I find it somewhat surprising that the author of Gradus ad Parnassum, sive manuductio ad Compositionem Musicae Regularem (1725) produced so relatively little music for keyboard. His famous primer on counterpoint was the go-to textbook of its time for that art, and proved crucial in the training of both Mozart and Beethoven. Fux was clearly a revered figure of his time (indeed the legendary Ludwig von Köchel later provided one of many catalogues for his oeuvre). He rose from peasant stock to essentially being talent-spotted by Emperor Leopold I in Vienna who had apparently been taken by Fux’s Masses. In terms of recordings it could be argued he is still somewhat under-represented in the catalogues despite sporadic releases of note – one example was last year’s issue on Ricercar, partly dedicated to his splendid Kaiserrrequiem in a revelatory recording by Vox Luminis under Lionel Meunier, coupled with the equally fascinating Requiem by J.C. Kerll.
Filippo Emanuele Ravizza has featured in recordings of obscure harpsichord repertoire before – including the complete harpsichord works of Giovanni Platti, (the Musicweb review can be found here) and works by Domenico Alberti (of Alberti bass fame), both on the Concerto label. He has provided the notes for this Fux disc, and correctly points out that these multi-movement works offer a seamless blend of French and German styles. Having said that, while these pieces are never less than formally convincing, for some listeners the music itself might seem easier to admire than to love.

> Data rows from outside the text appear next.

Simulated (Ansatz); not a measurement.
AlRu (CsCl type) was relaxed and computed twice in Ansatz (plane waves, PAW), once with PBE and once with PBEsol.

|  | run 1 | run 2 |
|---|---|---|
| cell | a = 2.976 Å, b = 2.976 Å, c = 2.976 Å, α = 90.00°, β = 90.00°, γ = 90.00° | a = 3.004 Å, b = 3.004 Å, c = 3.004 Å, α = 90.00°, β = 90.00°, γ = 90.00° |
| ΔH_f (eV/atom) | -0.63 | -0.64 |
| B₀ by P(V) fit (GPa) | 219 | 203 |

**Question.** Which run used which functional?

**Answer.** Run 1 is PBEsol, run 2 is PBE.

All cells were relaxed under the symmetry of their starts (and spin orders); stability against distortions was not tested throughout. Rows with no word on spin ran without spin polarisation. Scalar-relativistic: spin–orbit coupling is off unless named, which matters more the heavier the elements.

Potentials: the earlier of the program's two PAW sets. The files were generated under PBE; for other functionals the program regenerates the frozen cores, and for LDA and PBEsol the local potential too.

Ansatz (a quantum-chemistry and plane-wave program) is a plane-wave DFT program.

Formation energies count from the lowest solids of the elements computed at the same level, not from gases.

I have found two other recordings containing selections of this repertoire, by Susanne Pumhösl on Preiser Records (PR90576) and by Dorota Cybulska-Amsler (originally released on the K617 label, now available as a download through Phaia Music). Interestingly Partitas Nos 1 and 3, the Capriccio and the Ciaccona feature on both of these discs and seem to be without question the most absorbing of these works, particularly the extended Ciaccona. One problem with comparison is that the different Fux cataloguing systems (eg the K numbers and E numbers identified here) do not always ensure that the same music is involved. So for example in Partita No 3 while Ravizza’s and Cybulska-Amsler’s third movement is a Gavotte ,for Pumhösl it is a (completely different) Bourrée. This is not the only textual dissimilarity. Ravizza’s notes touch on these ambiguities but the translation stops short of clarifying them.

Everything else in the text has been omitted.